Comprising three primary stages—data readiness, feature mining, and categorization—the proposed system employs a novel neural network for music genre classification. By leveraging spectrograph features from short song clips, the CNN architecture incorporates multi-scale time-frequency information, resulting in classification accuracies of 93,9 %, 96,7 %, and 97,2 % on GTZAN, Ballroom, and Extended Ballroom benchmark datasets, respectively.^(13,14,15) Training a Convolutional Neural Networks model on Mel-Frequency Cepstral Coefficients achieved an accuracy of 43 %. Additionally, a novel texture selector based on K-Means was introduced to identify diverse sound textures within tracks, highlighting the significance of capturing texture diversity for enhancing classification performance. A parallel CNN network structure was also devised to extract features from music.^(16,17,18) Features like non-negative matrix factorization and Short-Time Fourier Transform and pitch are extracted and are then subjected to a classification process via Deep Convolutional Neural Network (DCNN) model. To improve the classification accuracy, the DCNN model is trained using a new Self Adaptive model through optimizing the weight. CNN-based music classifier named Bottom-up Broadcast Neural Network (BBNN) is trained on STFT spectrograms extracted from the music clip. An accuracy of 97,51 % and 74,39 % over the GTZAN and the FMA dataset respectively.^(19,20)

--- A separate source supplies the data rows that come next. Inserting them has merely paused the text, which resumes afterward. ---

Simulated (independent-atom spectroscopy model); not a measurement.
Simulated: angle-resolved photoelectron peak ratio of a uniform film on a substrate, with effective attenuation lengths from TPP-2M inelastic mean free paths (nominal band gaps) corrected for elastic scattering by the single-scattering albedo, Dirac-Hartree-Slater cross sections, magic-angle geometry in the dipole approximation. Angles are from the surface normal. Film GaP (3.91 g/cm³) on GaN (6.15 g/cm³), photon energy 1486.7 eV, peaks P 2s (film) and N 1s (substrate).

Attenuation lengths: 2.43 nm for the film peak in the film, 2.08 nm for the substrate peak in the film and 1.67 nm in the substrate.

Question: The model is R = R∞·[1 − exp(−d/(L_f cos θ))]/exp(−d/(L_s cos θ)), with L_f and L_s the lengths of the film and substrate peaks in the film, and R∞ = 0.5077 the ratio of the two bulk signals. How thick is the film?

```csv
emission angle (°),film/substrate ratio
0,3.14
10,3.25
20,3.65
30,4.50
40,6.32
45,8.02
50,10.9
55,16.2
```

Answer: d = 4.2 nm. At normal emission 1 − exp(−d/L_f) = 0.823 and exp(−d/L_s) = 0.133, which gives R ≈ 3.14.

Literature surveys reveal that most of the research is carried out in music genre classification mostly using same datasets on machine learning and deep learning models and recently some research was carried out on Western music classification. However, no research has been carried out in classification of semi or light classical music of the North Indian music genre. Even though varieties of music genres exist in North Indian classical music due to cultural diversity, in this research only eleven kinds of semi-classical music are chosen for classification purposes. The accuracy achieved on these models still needs a lot of improvement and there is huge scope to experiment with new models on different genres of music which are untouched by the past researchers. This is novel research using deep learning with dual optimized ANN architecture integrated with Cat Swarm and Optimal Brain Damage for pruning. Proposed Architecture is shown in figure 1.

 

Figure 1. Architecture Diagram

 

METHOD

ANN Commonly termed as Artificial Neural Network; it is a simulation of the natural nervous system found in humans. ANN exhibits adaptability, learning, generalization, fault tolerance, and self-organizing features which are very interesting to study. It can solve complex problems by applying massive parallel processing. ANN structure consists of hidden layers, input and output layers, and connection weights and links. The processing units of ANN are neurons called MLP (Muti Layer Perceptron). The number of parameters can be varied based on the complexity of the problem. Training with ANN involves trying out different values of weights until the optimum output is obtained. It involves identifying the optimum set of weights to reach a realistic output that closely resembles the actual target. Building optimal ANNs that can output high accuracy is a challenging research task. The efficiency of the ANN can be improved still further by choosing appropriate optimization algorithms.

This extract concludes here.